Prove that there is no polynomial $P(x)$ with integer coefficients such that $$
P(\sqrt[3]{5}+\sqrt[3]{25})=2\sqrt[3]{5}+3\sqrt[3]{25}$$🔑
Proof: Assume that there is a polynomial $P(x)$ of degree $n$, with integer coefficients, and without trivial root of $0$, such that
$$P(\sqrt[3]{5}+\sqrt[3]{25})=2\sqrt[3]{5}+3\sqrt[3]{25}$$
Therefore, $P(x)$ can be expressed as $$P(x)=a_nx^n+a_{n-1}x^{n-1}+\ldots a_2x^2+a_1x+a_0$$
where $n\ge 0$, $a_i$ are integers, $i=0,1,2,\ldots, n$, and $a_0\ne 0$, and $a_n\ne 0$.
Let $t=\sqrt[3]{5}+\sqrt[3]{25}$, then $$P(t)=2\sqrt[3]{5}+3\sqrt[3]{25}$$ Because $$t^3=(\sqrt[3]{5}+\sqrt[3]{25})^3=5+15(\sqrt[3]{5}+\sqrt[3]{25})+25=30+15t$$
Therefore the minimum polynomial equation with a root as $t=\sqrt[3]{5}+\sqrt[3]{25}$ is $$x^3-15x-30=0$$ By Euclidean division of polynomials with integer coefficients, for divisor $x^3-15x-30$, there exists a unqiue $Q(x)$ and a unique $R(x)$ so that
$$P(x)=(x^3-15x-30)Q(x)+R(x)$$
where $Q(x)$ is a polynomial of degree $n-3$ with integer coefficients, and $R(x)$ is a
polynomial of degree at most $2$ with integer coefficients. Note that if $n<3, Q(x)=0$.

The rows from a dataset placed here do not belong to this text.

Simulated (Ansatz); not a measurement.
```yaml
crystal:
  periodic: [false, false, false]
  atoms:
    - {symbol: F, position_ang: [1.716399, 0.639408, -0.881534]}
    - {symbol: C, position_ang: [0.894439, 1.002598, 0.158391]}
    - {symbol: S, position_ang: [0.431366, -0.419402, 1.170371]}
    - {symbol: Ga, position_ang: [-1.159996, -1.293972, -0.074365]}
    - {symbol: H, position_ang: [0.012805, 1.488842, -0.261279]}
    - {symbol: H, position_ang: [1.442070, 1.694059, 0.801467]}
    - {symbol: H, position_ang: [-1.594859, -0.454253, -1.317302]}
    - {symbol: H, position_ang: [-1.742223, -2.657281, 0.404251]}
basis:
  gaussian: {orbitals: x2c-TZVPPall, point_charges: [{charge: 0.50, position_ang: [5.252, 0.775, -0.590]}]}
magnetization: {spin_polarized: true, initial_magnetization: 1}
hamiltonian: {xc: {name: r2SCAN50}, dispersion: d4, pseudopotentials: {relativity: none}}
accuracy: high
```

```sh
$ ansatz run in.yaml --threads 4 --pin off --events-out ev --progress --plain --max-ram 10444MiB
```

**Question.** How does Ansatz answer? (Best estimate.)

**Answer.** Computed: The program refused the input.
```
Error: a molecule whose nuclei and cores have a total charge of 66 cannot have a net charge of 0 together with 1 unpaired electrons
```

Because $t=\sqrt[3]{5}+\sqrt[3]{25}$ is a root of polynomial equation $x^3-15x-30=0$, we have $$P(t)=(t^2-15t-30)Q(t)+R(t)=0\cdot Q(t)+R(t)=R(t)=2\sqrt[3]{5}+3\sqrt[3]{25}$$ Let $$R(x)=ax^2+bx+c$$ where $a$, $b$, and $c$ are integers, which also covers the cases when degree $n$ is $0$, $1$, or $2$, we have
$$\begin{array}{ccccl}
P(t)&=&R(t)&=&a(\sqrt[3]{5}+\sqrt[3]{25})^2+b(\sqrt[3]{5}+\sqrt[3]{25})+c \\
& & &=&a(\sqrt[3]{25}+10+5\sqrt[3]{5})+b(\sqrt[3]{5}+\sqrt[3]{25})+c \\
& & &=&(5a+b)\sqrt[3]{5}+(a+b)\sqrt[3]{25}+(10a+c) \\
& & &=&2\sqrt[3]{5}+3\sqrt[3]{25}
\end{array}$$
Because $\sqrt[3]{5}$ and $\sqrt[3]{25}$ are irrational numbers that do not share any rational common factors, in order to satisfy the following equation:
$$(5a+b)\sqrt[3]{5}+(a+b)\sqrt[3]{25}+(10a+c)=2\sqrt[3]{5}+3\sqrt[3]{25}$$ where $a+b$, $5a+b$, $10a+c$ are integers, which are rationals, we must have the following:
$$
\left\{
\begin{array}{rcrcrc@{\qquad}l}
5a & + & b & & & = & 2 \\
a & + & b & & & = & 3 \\
10a & & & + & c & = & 0
\end{array}
\right.
$$
Solving the above equations, we have $a=-\dfrac{1}{4}$, $b=\dfrac{13}{4}$, and $c=\dfrac{5}{2}$. Hence,
$$R(x)=-\dfrac{1}{4}x^2+\dfrac{13}{4}x+\dfrac{5}{2}$$ However, the above result contradicts the assumption that $R(x)$ is a polynomial with integer coefficients, nor does it work if degree $n$ is $0$ or $1$. Additionally, because $$P(x)=(x^3-15x-30)Q(x)+R(x)$$ where $Q(x)$ is a polynomial of degree $n-3$ with integer coefficients, it also contradicts the assumption that $P(x)$ is a polynomial with integer coefficients.
Therefore, the original assumption is false, which completes the proof that there is no polynomial $P(x)$ with integer coefficients such that
$$P(\sqrt[3]{5}+\sqrt[3]{25})=2\sqrt[3]{5}+3\sqrt[3]{25}$$$\boxed{\phantom{\ }}$